Accounting qualifications are more popular than ever. Many colleges, universities and educational institutions now offer part-time courses and home learning courses, as well as the traditional full-time courses. With government tuition fee assistance and other debt related packages, it is now easier than ever to pay for education and become a qualified bookkeeper or accountant.
In the UK alone there are several bookkeeping and accounting courses and bodies. In this post I will give a break down of the main qualifications that are on offer. A lot of these courses are available at most colleges and universities or through distance learning.
ICB - Institute of Certified Bookkeepers
The ICB qualification is one of the most basic bookkeeping qualifications available in the UK. The qualification is usually in 3 tiers and depending on your experience and provider, can be completed within 3-24 months. Most ICB distance learning providers will let you move at your own pace. I completed my ICB within a year without committing too much time and effort (as little as 30 minutes a week).

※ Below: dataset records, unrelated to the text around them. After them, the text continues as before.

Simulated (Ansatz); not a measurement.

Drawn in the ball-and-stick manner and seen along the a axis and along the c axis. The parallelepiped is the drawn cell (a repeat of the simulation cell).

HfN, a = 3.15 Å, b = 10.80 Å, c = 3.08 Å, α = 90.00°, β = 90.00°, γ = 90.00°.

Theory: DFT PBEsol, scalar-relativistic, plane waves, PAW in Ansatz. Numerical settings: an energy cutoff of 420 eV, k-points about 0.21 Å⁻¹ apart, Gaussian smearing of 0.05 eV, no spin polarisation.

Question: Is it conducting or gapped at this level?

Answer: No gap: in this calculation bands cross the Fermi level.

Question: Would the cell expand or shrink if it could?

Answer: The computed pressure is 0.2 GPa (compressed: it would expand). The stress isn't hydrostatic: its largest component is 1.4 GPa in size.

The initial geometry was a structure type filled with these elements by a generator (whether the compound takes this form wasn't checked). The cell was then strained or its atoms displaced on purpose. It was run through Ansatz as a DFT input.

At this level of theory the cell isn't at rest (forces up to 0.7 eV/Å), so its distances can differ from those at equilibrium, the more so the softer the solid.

If you are a complete novice to bookkeeping and accounting, then the ICB qualification could be for you. It is generally the cheapest and simplest option.
For more info, please visit www.bookkeepers.org.uk
AAT - Association of Accounting Technicians
The AAT qualification is one of if not the most popular qualification available. Employers love it as it provides a firm accounting foundation and covers a variety of accounting principles. The AAT covers everything in the ICB qualification and a lot more. In the AAT qualification you will not just learn basic bookkeeping and double entry, you will learn about management accounts, debt management, credit law, personal and business taxation and cost accounting. The AAT is a 3 tier qualification and usually takes 2-3 years to complete. Those who are ICB qualified or have other relevant qualifications or experience can skip the first tier, which can reduce study time by 6-12 months.
I completed my AAT in 4 years, my first 2 tiers took a year each, attending college 2 evenings a week. I then decided to commit to a single evening a week, making my last tier 2 years. I highly recommend the AAT. It costs more than the ICB but is worth every penny!
For more information, please visit www.aat.org.uk
CIMA - Chartered Institute of Management Accountants
CIMA is the world’s largest and leading professional body of management accountants. Most accounting qualifications train people for private practice, external accounting, auditing and tax issues. CIMA prepares people for a career in business, it teaches skills for strategic advice, managing risk and making key decisions. The qualification is very much business and finance focused, the syllabus covers topics such as risk management, internal business audits, business strategy and financial analysis.
CIMA, ACCA and ACA cost considerably more than the ICB or AAT. The AAT is usually seen as a spring board for further accounting education such as the CIMA, ACCA and the ACA, but this is not always the case.
For more information about the CIMA qualification please visit www.cimaglobal.com
ACCA - Association of Chartered Certified Accountants
The ACCA is a global accounting qualification. It is usually chosen by those wanting to practice accounting privately and own or work in a chartered accountancy practice. The ACCA has lost slight popularity over the years due to accountants wanting a more business orientated qualification, like the CIMA. Those who are AAT qualified can reduce the study time for the ACCA qualification.
For more information about the ACCA qualification please visit www.accaglobal.com
ACA (ICAEW) - Institute of Chartered Accountants in England and Wales
The ACA is very similar to the ACCA. The ACA is very traditional in it's approach and appeals to more senior accountants. The ACCA seems to have a younger membership.